Article: AMD's Mobile Strategy
By: Kevin G (kevin.delete@this.cubitdesigns.com), January 6, 2012 9:02 am
Room: Moderated Discussions
Dan Fay (daniel.fay@gmail.com) on 1/4/12 wrote:
---------------------------
>>
>>Let's just recap the costs:
>>
>>1. More die area for L4 controller
>>2. More die area for pins
>>3. More validation for different models
>>4. External SRAM chips (how much would a 32MB SRAM cost?)
>>5. More complex packaging, lower total yields
>>6. Need to design a new snoop filter to deal with larger cache sizes in servers
>>
>>Those costs are pretty significant.
>
>What I could see as possibly more realistic is for AMD to provide a fast, local
>DRAM memory in the neighborhood of 256-512MB (perhaps something like GDDR5) on its
>processors to improve embedded GPU performance. This memory could then be repurposed
>on servers and/or HPC systems as a high-speed, local, general-purpose memory.
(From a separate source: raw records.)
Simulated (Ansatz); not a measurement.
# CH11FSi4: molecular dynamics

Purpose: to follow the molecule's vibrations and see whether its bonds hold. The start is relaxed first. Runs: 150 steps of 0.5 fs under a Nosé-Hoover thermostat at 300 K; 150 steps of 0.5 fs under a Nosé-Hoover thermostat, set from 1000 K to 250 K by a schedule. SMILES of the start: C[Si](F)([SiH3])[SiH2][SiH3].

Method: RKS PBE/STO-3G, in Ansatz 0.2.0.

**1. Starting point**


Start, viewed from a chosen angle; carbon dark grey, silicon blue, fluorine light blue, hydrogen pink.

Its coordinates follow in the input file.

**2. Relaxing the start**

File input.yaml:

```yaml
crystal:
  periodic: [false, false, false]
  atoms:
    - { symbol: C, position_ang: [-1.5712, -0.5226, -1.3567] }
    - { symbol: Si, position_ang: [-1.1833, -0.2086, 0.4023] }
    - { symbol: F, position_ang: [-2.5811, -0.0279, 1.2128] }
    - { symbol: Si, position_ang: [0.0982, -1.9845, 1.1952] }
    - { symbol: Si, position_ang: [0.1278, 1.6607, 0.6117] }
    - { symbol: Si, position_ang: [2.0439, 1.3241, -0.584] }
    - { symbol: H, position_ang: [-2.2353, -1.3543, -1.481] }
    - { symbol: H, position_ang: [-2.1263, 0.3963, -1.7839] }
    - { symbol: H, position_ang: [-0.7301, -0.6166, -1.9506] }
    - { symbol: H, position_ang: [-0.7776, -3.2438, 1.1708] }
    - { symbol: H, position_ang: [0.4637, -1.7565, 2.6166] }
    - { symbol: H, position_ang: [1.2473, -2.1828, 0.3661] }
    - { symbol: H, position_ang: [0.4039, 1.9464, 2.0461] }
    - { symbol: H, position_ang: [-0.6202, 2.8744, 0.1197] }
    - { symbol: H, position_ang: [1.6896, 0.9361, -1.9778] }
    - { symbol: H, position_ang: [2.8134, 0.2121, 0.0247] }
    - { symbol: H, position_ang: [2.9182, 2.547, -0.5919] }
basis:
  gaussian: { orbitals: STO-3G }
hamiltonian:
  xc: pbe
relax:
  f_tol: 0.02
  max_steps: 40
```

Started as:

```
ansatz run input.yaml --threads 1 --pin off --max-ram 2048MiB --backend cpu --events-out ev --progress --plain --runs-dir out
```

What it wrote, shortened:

I figure AMD is already going in this direction. On the GPU side of things, they have one example on the market and soon two. The Xbox 360's GPU uses eDRAM in a method that fits this example. AMD is also involved in the Wii U's GPU so there is a good chance that eDRAM will make an appearance there, possibly on die with several POWER based CPU's from IBM. I would also surprise me if MS and Sony didn't utilize eDRAM in some fashion for their next generation of consoles as well.
Next generation of systems are all expected to have 1920 x 1080 as their ideal resolution. A 64 bit HDR frame buffer would be just under 16 MB and you'd also want to include the z-buffer which would be under 8 MB in this case. Such large amount in a SoC would probably run over 300 mm^2 at 32 nm but over the course of the console's life time this would be reduced as it moves to new process nodes. A massive 32 MB or 48 MB eDRAM die would also be feasible for a MCM. Packaging costs would be high for a wide parallel bus between the dies. If certain units are moved onto the eDRAM package, then high clock serial links can work as evidence in the Xbox 360 example.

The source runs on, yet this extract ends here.